The lights under their bushels.

Sometimes one just has to wonder at the intelligence of large software companies. Two recent events have lead me to believe this is especially true of two of the biggest rivals on the web application scene: Netscape and Microsoft.

The first of these was a demonstration of what has to be the hidden jewel in Netscape’s suite of web servers and applications: the Process Manager web application environment. Process Manager is a powerful object oriented tool allows you to create process-driven applications, allowing the flow of an application to define the structure of the scripts and HTML pages.

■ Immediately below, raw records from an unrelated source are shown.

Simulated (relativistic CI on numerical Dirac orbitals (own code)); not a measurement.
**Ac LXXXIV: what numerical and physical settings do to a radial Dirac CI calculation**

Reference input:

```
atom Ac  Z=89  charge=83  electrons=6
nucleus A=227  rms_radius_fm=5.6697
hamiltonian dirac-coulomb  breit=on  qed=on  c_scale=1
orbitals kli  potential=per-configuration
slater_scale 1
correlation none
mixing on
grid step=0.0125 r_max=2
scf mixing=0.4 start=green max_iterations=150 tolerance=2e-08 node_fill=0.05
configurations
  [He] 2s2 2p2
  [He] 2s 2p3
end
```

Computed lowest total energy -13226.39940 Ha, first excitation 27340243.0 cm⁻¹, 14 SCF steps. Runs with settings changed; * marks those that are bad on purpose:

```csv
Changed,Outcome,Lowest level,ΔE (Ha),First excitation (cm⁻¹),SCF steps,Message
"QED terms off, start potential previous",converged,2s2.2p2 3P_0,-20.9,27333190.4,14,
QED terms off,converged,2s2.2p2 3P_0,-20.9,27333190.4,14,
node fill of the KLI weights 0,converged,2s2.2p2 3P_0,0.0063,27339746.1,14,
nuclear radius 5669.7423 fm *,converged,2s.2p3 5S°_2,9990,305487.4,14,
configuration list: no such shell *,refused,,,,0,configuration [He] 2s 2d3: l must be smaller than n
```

This was followed by a technical seminar of the Back Office User Group, which took as its theme “The Hidden Microsoft”. It was somewhat disheartening to see the number of senior IT managers who hadn’t considered using any of the technologies introduced in the NT 4.0 Option Pack: the Transaction Server, the Message Queue and the Windows Scripting Host.

So what are these hidden crown jewels like, and what can you use them for? It’s time to take a look at some of the more unusual features of Windows scripting, taking advantage of its links with COM and the MTS, as well as looking at how a tool like Process Manager works.

Building XML-driven COM objects using Windows Scripting

One the most powerful features of Windows is the Windows Scripting Host. Using the Active Scripting engine that’s evolved from browser scripting technologies and Active Server Pages, the Windows Scripting Host gives you the tools to build complex server side scripts that work with COM objects – on Windows 95, 98 and NT. As more and more Windows applications start to expose COM interfaces, the Windows Scripting Host is going to become a powerful tool for system administrators – as well as developers working on Intranet applications.

Now Microsoft has extended their scripting model to introduce Server Scriptlets. Server Scriptlets allow you to use existing Active Scripting skills to build scripts that can be used as COM objects – which can be hosted in MTS packages. When combined with some of the latest web application technologies introduced with Internet Explorer 5.0, Server Scriptlets offer the web application developer with a quick and effective tool for creating middle-tier objects and components.

Two recent columns have looked at two aspects of Microsoft’s scripting environment: DHTML behaviours and the XML document object model. Combining the two technologies in Server Scriptlets, gives you an effective tool for data manipulations. The DHTML behaviour model introduced with Internet Explorer 5.0 allows the scripting content of a web page to be abstracted into external scriptlets that can be used to add actions to HTML page elements. The structure of a DHTML behaviour scriptlet is identical to that of a Server Scriptlet, both embedding scripting in an XML framework.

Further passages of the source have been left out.